If you wanted to create the first plot from scratch, you could plot fitted(dep_reg) against resid(dep_reg).

plot_model from the sjPlot package can give us a nice visualisation of the effects in our model, automatically choosing the right kind of plot for the predictor depending on whether it’s continuous or categorical:

plot_model(dep_reg,
# We want to see the effect of each predictor,
#   but lots of other plot types are available
type = "eff",
terms = "neuroticism")

plot_model(dep_reg,
type = "eff",
terms = "sex")

You’re also not stuck with the default presentation of results from summary(), as there are lots of ways to turn your model into a nice-looking table for publication. tab_model(), also from the sjPlot package, produces good tables for regression models:

tab_model(dep_reg)

6.6 Pointless flashy nonsense

NOTE: Don’t try to run this code (for now), it requires some libraries that are tricky to install.

library(rgl)

hex_gg = ggplot(cow, aes(x =  neuroticism, y = extraversion)) +
stat_bin_hex(aes(fill = stat(density), colour = stat(density)),
bins = 10,
size = 1) +
scale_fill_viridis_c(option = "B") +
scale_color_viridis_c(option = "B", guide = "none") +
labs(x = "Neuroticism", y = "Extraversion", fill = "",
colour = "") +
theme_minimal()
hex_gg

plot_gg(hex_gg, multicore = TRUE, windowsize = c(800, 800))
render_movie("silly.mp4", phi = 40, theta = 30)

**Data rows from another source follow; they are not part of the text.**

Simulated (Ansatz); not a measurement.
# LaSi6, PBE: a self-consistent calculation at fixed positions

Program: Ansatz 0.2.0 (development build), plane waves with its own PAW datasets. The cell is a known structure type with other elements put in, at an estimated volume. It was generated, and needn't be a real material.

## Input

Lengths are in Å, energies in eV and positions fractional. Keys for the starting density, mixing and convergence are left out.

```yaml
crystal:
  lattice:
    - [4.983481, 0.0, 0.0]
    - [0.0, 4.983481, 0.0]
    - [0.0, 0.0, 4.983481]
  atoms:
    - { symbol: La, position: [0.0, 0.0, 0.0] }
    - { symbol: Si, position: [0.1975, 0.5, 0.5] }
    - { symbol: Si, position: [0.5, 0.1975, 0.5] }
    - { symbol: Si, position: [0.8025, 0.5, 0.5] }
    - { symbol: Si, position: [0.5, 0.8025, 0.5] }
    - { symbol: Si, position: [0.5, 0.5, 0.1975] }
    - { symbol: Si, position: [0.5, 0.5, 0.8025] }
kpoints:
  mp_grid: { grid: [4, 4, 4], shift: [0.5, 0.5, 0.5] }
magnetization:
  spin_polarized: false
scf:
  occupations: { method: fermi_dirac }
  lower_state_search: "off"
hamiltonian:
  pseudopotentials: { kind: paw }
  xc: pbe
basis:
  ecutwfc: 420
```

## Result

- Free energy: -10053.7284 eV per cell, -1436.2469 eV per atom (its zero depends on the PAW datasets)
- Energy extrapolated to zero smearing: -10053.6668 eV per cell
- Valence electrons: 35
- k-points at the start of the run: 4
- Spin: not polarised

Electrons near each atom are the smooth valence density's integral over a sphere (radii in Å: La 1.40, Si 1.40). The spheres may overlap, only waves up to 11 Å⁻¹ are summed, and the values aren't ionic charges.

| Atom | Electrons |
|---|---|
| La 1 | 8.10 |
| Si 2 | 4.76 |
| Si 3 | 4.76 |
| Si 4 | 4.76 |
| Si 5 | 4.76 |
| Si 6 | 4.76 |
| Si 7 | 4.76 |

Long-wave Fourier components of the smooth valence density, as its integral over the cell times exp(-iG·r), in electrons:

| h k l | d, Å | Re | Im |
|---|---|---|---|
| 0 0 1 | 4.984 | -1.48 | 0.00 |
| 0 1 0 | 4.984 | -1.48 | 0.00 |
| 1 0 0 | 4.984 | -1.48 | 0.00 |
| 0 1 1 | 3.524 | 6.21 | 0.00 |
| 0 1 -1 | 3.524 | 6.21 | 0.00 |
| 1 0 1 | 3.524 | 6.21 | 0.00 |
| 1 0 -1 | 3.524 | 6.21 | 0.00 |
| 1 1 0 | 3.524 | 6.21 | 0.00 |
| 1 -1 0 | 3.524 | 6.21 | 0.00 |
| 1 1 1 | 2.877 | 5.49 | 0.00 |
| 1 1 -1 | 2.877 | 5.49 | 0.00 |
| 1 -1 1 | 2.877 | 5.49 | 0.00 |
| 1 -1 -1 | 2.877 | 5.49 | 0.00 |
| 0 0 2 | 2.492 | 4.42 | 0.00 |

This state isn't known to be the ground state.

1. Some of the most common problems in R result from text data that should just be in character format being stored as factor. factor should only be used if you have categorical variables with a fixed number of levels (usually a small number). If you have text columns, check how they’ve been stored.

2. Keen readers will notice that the positive correlation is there because we put it there when generating the fake depression variable.